BRACKETTVILLE, Texas—Law enforcement authorities are releasing human smugglers with a citation rather than arresting them as counties struggle with a critical shortage in jail space.
Small counties aren’t set up for the overwhelming increase in cross-border crime, and smugglers who are here illegally are often passed to Border Patrol to be repatriated without being charged.
The jail in Kinney County, Texas, holds a maximum of 14 people, but the sheriff tries to hold two spaces open for “something violent, or something out of the ordinary.”
Sheriff Brad Coe said he has 12 inmates in his jail right now, as well as another six being housed in the neighboring Val Verde County jail. Ten of the 18 are in jail for the smuggling of illegal aliens.
Coe said jail space is the biggest problem in small counties dealing with the border crisis.
A Kinney County deputy pulled over a woman on May 24 who had a warrant out for her arrest and was driving without a license. The deputy was forced to let her go because the jail doesn’t accommodate females.
Coe said the result is that “the scouts are females [and] the drivers are starting to be female.”
On June 25, law enforcement gave Border Patrol custody of a driver who was allegedly smuggling nine illegal immigrants, because the Kinney County jail was full. The driver, an illegal immigrant from Mexico, also had an active arrest warrant out for driving while intoxicated in San Antonio.
Border Patrol agents on the scene confirmed that they would most likely return the man back across the border without charging him with smuggling.
Frustrated by the lack of federal charges, a Texas State Trooper filed state charges against the driver so there would be an arrest warrant out for him for felony smuggling the next time he’s caught in the United States.
As law enforcement pursued the driver during the initial traffic stop, the driver stopped the vehicle and all of the occupants fled across the road, climbed a game fence onto a ranch, and attempted to evade arrest. Officers retrieved the driver and three illegal immigrants. Six others remained at large.

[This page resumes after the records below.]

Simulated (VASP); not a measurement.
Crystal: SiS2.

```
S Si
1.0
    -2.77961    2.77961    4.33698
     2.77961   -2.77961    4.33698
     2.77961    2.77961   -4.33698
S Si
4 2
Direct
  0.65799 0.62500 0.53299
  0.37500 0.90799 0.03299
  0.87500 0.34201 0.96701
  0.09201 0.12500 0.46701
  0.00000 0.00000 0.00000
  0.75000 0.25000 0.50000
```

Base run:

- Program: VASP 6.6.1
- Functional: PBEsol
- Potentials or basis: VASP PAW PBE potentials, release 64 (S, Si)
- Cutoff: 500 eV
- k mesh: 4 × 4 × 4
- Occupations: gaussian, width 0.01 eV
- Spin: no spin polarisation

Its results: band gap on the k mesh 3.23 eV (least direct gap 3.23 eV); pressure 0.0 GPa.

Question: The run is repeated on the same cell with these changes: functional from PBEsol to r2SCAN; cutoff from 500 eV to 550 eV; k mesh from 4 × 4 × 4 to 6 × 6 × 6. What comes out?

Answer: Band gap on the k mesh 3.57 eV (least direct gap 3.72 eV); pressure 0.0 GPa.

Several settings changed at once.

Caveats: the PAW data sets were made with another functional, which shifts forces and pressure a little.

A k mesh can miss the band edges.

As the driver and the three illegal immigrants from Mexico were being detained, the ranch owner drove past and said he wanted them charged with trespassing on his land, a misdemeanor. But a full jail prevented charges from being laid. Instead, Border Patrol took custody to process the migrants and return them to Mexico.
Coe said he wants to stick illegal immigrants with any charges he can, so that it might deter them from coming to his county, but he doesn’t have the infrastructure to do it.
Neighboring Uvalde County Sheriff Ruben Nolasco has the same issues, especially with the spike in human smuggling in his county. Law enforcement is catching at least two loaded smuggling vehicles per day through Uvalde.
“It’s getting to the point that it’s filling up my jail. So that’s becoming a problem,” Nolasco told The Epoch Times.
If the jail is full, the smugglers will be processed and given a court date with the “hope that they'll come back,” he said.
State Assistance
Illegal border apprehensions hit 180,034 in May, a 21-year monthly high, according to Customs and Border Protection statistics. So far this fiscal year, Border Patrol has apprehended almost half a million illegal aliens entering the state of Texas from Mexico.Texas Gov. Greg Abbott issued a state disaster declaration on June 1, and on June 10, he said state resources will be deployed to enforce “all federal and state criminal laws such as criminal trespassing, smuggling, and human trafficking.”
The Texas Department of Public Safety (DPS) didn’t comment on whether the plan was to prioritize charging illegal aliens on private land, or just anyone they came into contact with, including those being smuggled in vehicles.
DPS Troopers have been involved in 413 vehicle pursuits along the Texas–Mexico border from March through June 24, DPS press secretary Ericka Miller told The Epoch Times.
DPS recently emptied the Briscoe Unit prison facility in Dilley, Texas, in preparation for the incarceration of illegal aliens arrested under state law. It’s a male-only unit with a capacity of 1,384 beds.
“It was determined that the Briscoe Unit was in a strategic location to house those arrested for committing a crime along the border and had adequate staffing to run the facility,” Abbott’s press secretary, Renae Eze, said in a statement on June 18.
The Texas Department of Criminal Justice told The Epoch Times on June 28 that no illegal immigrants had been placed in the facility yet.
Coe said the facility in Dilley—almost 100 miles away—isn’t a practical solution for his county, as the transport back and forth is prohibitive with his limited resources.
“And even at that facility that will hold, say, 1,000 people, if everybody on the border’s doing it, then that facility’s going to fill up over a weekend. And then what?” he said.
Coe said if he had the guards, he'd set up tent space next to his detention facility to house more criminals. But he already has two jailer jobs open and lamented how low the wages are. “My head jailer, who’s been here 25 years, she makes $14 per hour.”
On June 25, Abbott issued a statewide call for jailers across the state to assist border sheriffs with operating detention facilities and providing jail beds for those arrested on state charges related to the border crisis.
Coe is hoping he can tap into some state resources to alleviate his jail space issue, but it’s not as immediate as he'd like.
The other bottleneck, he said, is that the district judge only hears felony cases coming out of Kinney County once per month.